If you ever want to compliment a woman’s appearance in Chinese, you have two safest options: cannibalistic 秀色可餐 (literally ‘beautiful to the point of edibility’) and ecocidally apocalyptic 沈魚落雁・閉月羞花 (literally ‘sinks fish, drops geese, shuts the moon, disgraces flowers’).
And as everyone knows, the ecocidally apocalyptic choice is also the most classic one, as it has been distributed between the Four Great Beauties of China·中國四大美人 in the following expression:
昭君落雁
貂蝉閉月
貴妃羞花
(Xi Shi sinks fish, [Wang] Zhaojun drops geese, Diao Chan shuts the moon, [Yang] Guifei disgraces flowers.)
Little did i know that the variation of the later ecocidal expression had not been original creaation, as the similar, yet definitely different quote had been present all this time in the Book of Zhuangzi:
人之所美也
魚見之深入
鳥見之高飛
麋鹿見之決驟
四者孰知天下之正色哉
(Mao Qiang and Li Ji are what people consider beautiful, but if fish see them they will swim into the depths; if birds see them, they will fly away into the air; if deer see them, they will gallop away. Among these four, who knows what is rightly beautiful in the world?)
First of all, we see that very similar metaphors with animals were used to speak about the purported beauty of the two totally different women, obviously famous beauties of Zhuangzi’s time. (Their names have been remembered and can be still used as an idiom for a woman’s beauty in modern Chinese.) So the metaphors were simply repurposed later when the ‘Four Beauties of China’ became established.
Secondly, we can observe that the birds (later respecified as geese) do not fall, but rather fly higher in the sky. Of course, no ecocide was possible in a Taoist text! It was added later, obviously by some people with no regard for Mother Nature. Also, the fish does not ‘sink’ but simply submerges deeper.
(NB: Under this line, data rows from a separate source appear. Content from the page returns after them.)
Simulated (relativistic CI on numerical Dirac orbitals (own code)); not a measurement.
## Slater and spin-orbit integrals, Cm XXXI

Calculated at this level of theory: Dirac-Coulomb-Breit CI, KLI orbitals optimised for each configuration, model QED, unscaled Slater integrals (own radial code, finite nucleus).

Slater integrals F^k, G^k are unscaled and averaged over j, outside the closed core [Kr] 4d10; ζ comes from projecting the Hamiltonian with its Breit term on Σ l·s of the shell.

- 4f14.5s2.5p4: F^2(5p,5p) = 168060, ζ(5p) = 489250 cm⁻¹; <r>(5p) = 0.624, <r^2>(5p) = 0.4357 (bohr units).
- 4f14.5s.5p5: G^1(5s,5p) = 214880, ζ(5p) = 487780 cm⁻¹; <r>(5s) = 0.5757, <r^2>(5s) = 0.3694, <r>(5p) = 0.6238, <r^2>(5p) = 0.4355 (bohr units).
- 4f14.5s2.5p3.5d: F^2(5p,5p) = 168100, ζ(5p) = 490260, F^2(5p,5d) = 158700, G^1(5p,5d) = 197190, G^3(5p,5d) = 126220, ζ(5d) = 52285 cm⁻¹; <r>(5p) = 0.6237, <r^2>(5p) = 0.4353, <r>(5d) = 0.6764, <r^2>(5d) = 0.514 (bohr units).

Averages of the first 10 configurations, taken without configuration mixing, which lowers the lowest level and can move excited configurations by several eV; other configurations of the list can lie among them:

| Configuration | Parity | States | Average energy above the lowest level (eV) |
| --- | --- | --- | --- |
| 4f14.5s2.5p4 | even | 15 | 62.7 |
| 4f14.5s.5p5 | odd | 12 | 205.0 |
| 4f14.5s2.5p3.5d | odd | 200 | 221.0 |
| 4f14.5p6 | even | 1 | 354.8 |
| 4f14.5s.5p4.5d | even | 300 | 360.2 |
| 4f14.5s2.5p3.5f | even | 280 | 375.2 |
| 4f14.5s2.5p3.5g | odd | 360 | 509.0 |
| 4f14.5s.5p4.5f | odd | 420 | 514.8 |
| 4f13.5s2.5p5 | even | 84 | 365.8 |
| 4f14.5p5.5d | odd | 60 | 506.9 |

Thirdly, it has not been the compliment at all! As we can see, the idea here is that although everyone among humans considered Mao Qiang and Li Ji of utmost beauty, various animals would flee when they saw them. (That ‘but if’ in the translation has been added because of the overall context.) So, it’s not a discussion about female beauty at all, but rather about the relativity of human knowledge, much like the famous ‘happy fish’ story. And if one delved even deeper, it turns out that the topic being discussed is not simply the relativity of knowledge, but even deeper insight into the nature of human knowledge from the Taoist perspective, ‘even not knowing that one does not know’.
In other words, 沈魚落雁 is in fact a complete reversal of the original meaning of the quote, transcendental wisdom that has been misunderstood and repurposed for stupid compliments.